It’s a New York thing to use those old cabs at a wedding instead of a limo. You know – the checker cabs – the type you see in the old movies. And, I’ve gotta say, they’re pretty cool the first time you see them. Here’s the funny thing, though. I’m looking at a picture of a couple a week ago, and they got in a regular cab to get to their reception. And it occurs to me that in 30 years, when they or their children look at those pictures, they won’t see a modern cab. They’ll see a vintage cab from 2011. “Hey, remember those old cabs they used to use back then?” For all I know, people will rent 2011 cabs instead of using their teleportation machines to show up at their weddings.
The other day, I was looking through Jocelyn Lee’s latest book, Nowhere But Here. Soul searing and quite wonderful, I took a mental note that some of the images had “that look.” You know the one I’m talking about. The film look, which is both surging and waning at once. And as I was thinking about it, this question kept popping into my head. Might the current digital look be the vintage of 2030? After all, when everyone shot film, no one thought they were doing a special “film look.”
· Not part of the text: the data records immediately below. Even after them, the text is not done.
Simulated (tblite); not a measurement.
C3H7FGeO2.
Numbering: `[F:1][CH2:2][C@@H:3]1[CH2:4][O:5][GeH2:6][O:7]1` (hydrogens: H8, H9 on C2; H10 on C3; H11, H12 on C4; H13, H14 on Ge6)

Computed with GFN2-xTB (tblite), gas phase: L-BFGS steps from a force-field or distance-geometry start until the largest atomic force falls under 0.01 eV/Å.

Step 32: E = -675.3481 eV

History is anything but granular. You lose a certain amount of perspective as time passes. Memory does strange things, and what starts off as awful often becomes nostalgic, while what’s nostalgic often becomes awful. Bell bottoms, anyone? It came, it went, it came, and it went. Maybe it will come back. Maybe it won’t. But the point is that context is key. Without the bookend of the future to anchor the present, we can only guess as to the value of what we do. But we can be sure that some things will become iconic, while others fade into the distance.
Now this isn’t to suggest we should all go out an buy the crappiest cameras we can, but simply that there may well be something very special in that crappiness that we don’t see because we’re stuck in the present. There is undoubtedly a signature to current cameras – there always is – whether it be resolution, lens characteristics, noise artifacts, processing styles, curve profiles, blown out whites, noisy blacks, or some characteristic we don’t see. To us, these traits are annoying limitations. But to future generations, they could well be definitive of vintage digital photography. 20 years down the road, we might all be installing the latest plug-ins to create that 2011 look. And the cameras that will possess the most vintage goodness from the eyes of someone of 2030 aren’t likely to be the high-powered SLRs. They are outliers, the most successful escapees from the imprint of modern technology. I’d suggest we look to point and shoots or cell phones.
People talk of neutrality and longevity, and there are no doubt things that last, but making that assessment is anything but easy, especially where nostalgia comes into play. We’ll simply know when we know. But we live in a unique time and pursue a unique medium, where everything is in flux as we struggle to adjust to the breakneck freight train of technology. So whether you shoot on a cell phone, a Hipstamatic, an S95, or a D3, there are opportunities that abound. Don’t worry so much about what’s best. Just embrace it, push things, explore, and challenge. See where it will take you. As for the rest, only time will tell.